As anybody who has ever driven into Atlanta knows, traffic is bad. Really bad. According to the TomTom traffic index, there are only 11 cities in the nation that have traffic congestion worse than Atlanta. This may not sound particularly damning until one considers the fact that Atlanta is the 38th most populous city in the nation. All indicators point to this problem becoming worse. Since 2010 the population of Atlanta has increased by over half a million, and this trend will only continue in the future. Most projections have Atlanta’s population increasing to almost 9 million by the 2040s, an increase of approximately 4 million people.
There are a number of reasons for the traffic congestion in Atlanta. The root cause of most of these is urban sprawl. For decades Atlanta has been expanding through a seemingly endless amount of suburbs. The problem is that most of the people residing in this suburbs work in the metropolitan area itself. Twice a day there is a huge movement of people in and out of the city. The rates of congestion are highest during the morning and evening rush hours when these people are going in to or getting off of work.

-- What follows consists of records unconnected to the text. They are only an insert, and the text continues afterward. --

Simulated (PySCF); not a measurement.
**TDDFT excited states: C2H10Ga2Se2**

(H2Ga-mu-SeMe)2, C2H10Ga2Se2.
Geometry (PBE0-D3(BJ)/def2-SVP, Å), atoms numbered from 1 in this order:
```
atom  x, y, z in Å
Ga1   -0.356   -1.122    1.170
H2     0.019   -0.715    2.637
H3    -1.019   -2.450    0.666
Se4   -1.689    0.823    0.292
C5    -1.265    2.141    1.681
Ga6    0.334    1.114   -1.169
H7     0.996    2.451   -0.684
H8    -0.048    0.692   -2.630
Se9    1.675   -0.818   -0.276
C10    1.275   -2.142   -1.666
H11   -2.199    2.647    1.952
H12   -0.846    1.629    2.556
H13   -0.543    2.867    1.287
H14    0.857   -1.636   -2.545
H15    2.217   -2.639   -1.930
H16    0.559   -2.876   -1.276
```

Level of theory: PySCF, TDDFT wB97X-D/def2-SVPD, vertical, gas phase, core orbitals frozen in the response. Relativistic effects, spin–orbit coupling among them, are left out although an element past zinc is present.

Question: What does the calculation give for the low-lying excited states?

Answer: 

This wouldn’t be an issue if Atlanta had a sophisticated public transportation system that could accommodate this daily movement of people. However, MARTA is severely underdeveloped, paling in comparison to the transportation infrastructure boasted by other major cities. Plans to expand MARTA are in the works but any major structural improvement would likely take a decade or more to complete. In the foreseeable future people will continue to be forced to use cars for their commutes due to a lack of legitimate alternatives.
A third reason for the congestion has to do with the Atlanta Downtown Connector. The connector is one of the primary ways to enter Atlanta and is one of the most congested areas in the city. The connector was initially constructed almost half a century ago. At the time the connector was designed to accommodate thru traffic into the city. This would accommodate the commuter traffic we see today, but an issue has arisen. The connector is now being used predominantly by local traffic for intercity travel. This causes serious congestion and unsafe driving environments where cars get on the connector, only to cut across multiple lanes to make a quickly upcoming exit.
There are a number of ways that the city is looking to solve the congestion problems. Some alternatives include building transportation infrastructure specifically for intercity travel. These ideas range from building additional bridges or tunnels to investing heavily in public transportation infrastructure. There are also other options that could solve the problem in a more roundabout way. These options include simply closing down ramps onto the connector, charging a toll on the connector, limiting parking in the city, and attempting to reduce urban sprawl through incentivizing living in the city. It’s not clear what the best option is, but it is clear that something needs to be done soon.